Cross-posted at WLF’s contributor page

  • “They keep my belly full.”
  • “I like the simple ingredient list.”
  • “It’s offered in many flavors.”
  • “They are very edible.”

Those are all very good reasons why people buy Cheerios. They are not, however, good reasons to file a class action lawsuit against the maker of Cheerios, General Mills, for damages. Thankfully, that’s what a federal district court judge in New Jersey essentially found on September 10 in In re Cheerios Marketing and Sales Practice Litigation. The opinion is marked as “Not for Publication,” but Judge Sheridan’s reasoning on the issue of standing to sue is very instructive for other food and beverage companies facing consumer class actions.

The decision arose from a number of class action lawsuits filed in different federal courts and consolidated in the District of New Jersey. The claims piggybacked off of a 2009 Food & Drug Administration (FDA) warning letter. FDA informed General Mills that the company could not make specific cholesterol reduction claims about Cheerios without submitting the product to the formal drug approval process. General Mills made immediate changes to Cheerios labeling and marketing, but the class action lawyers pounced anyway, arguing that their clients either purchased Cheerios mistakenly relying on the cholesterol claims or paid more for Cheerios than they were worth.

A year ago, Judge Sheridan denied General Mills’s motion to dismiss and ordered limited discovery to determine, in part, what motivated plaintiffs’ purchases of Cheerios. After discovery ended, General Mills moved for summary judgment.

Citing to some of the above statements, which were made by plaintiffs during discovery, Judge Sheridan found that the class action representatives couldn’t prove injury-in-fact, and thus lacked standing to sue. No full refund for the product was due to the plaintiffs because some of them continued to consume Cheerios after learning of the “deception,” while others bought Cheerios for reasons other than its claimed cholesterol-lowering benefits. The plaintiffs also could not receive “benefit of the bargain” damages in part for the same reasons they couldn’t get a full refund (no reliance, kept eating Cheerios), and in part because they offered no estimate of any loss or overpayments.

Finally, the court found plaintiffs could not claim disgorgement of profits. Judge Sheridan stated that disgorgement is only available for acts of conscious wrongdoing. The federal rules for product health claims are uncertain enough that General Mills was legitimately “surprised” that FDA would require drug approval for Cheerios, and thus the company was not a conscious wrongdoer.  The judge added that disgorgement is “often ordered when no other form of relief will compensate for the injury.” Because General Mills addressed its alleged misstatements after FDA complained and were in further talks with FDA, the court said, “the wrong will be remedied in some fashion through regulatory intervention.”
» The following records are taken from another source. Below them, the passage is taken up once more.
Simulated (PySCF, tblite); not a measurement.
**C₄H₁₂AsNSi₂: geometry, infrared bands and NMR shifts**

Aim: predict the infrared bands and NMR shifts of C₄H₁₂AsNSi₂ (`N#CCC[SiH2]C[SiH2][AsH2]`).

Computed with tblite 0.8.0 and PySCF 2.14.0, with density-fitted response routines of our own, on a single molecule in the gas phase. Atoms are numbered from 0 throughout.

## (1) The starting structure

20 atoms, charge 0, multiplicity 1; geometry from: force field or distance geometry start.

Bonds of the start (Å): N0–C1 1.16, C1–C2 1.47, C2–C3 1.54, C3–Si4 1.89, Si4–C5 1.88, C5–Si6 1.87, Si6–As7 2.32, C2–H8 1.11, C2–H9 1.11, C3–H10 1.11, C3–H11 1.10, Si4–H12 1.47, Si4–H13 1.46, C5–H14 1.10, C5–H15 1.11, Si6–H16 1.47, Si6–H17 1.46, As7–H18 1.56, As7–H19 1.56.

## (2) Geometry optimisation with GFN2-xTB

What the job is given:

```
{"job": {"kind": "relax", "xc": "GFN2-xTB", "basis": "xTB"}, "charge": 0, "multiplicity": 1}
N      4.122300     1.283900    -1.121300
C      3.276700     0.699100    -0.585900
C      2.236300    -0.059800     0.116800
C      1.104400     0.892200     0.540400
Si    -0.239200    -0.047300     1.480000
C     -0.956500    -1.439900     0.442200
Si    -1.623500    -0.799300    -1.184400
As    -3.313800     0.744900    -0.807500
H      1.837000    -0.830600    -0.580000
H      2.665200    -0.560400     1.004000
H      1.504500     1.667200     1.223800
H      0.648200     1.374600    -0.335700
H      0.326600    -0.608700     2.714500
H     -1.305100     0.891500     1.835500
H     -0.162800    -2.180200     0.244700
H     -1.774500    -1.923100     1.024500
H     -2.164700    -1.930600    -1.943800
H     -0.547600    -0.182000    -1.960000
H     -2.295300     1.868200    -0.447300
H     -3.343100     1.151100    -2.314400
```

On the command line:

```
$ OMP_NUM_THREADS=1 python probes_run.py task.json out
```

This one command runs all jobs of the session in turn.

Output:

Often, the last thing targets of these types of consumer class actions want is to be subject to discovery. But General Mills succeeded in having the scope of discovery limited, and took advantage of the chance to scrutinize the plaintiffs’ motivation for buying their product. Fortunately, Judge Sheridan properly applied the legal principles of standing to dismiss the claims, an action that hopefully won’t go unnoticed by class action lawyers or other federal judges.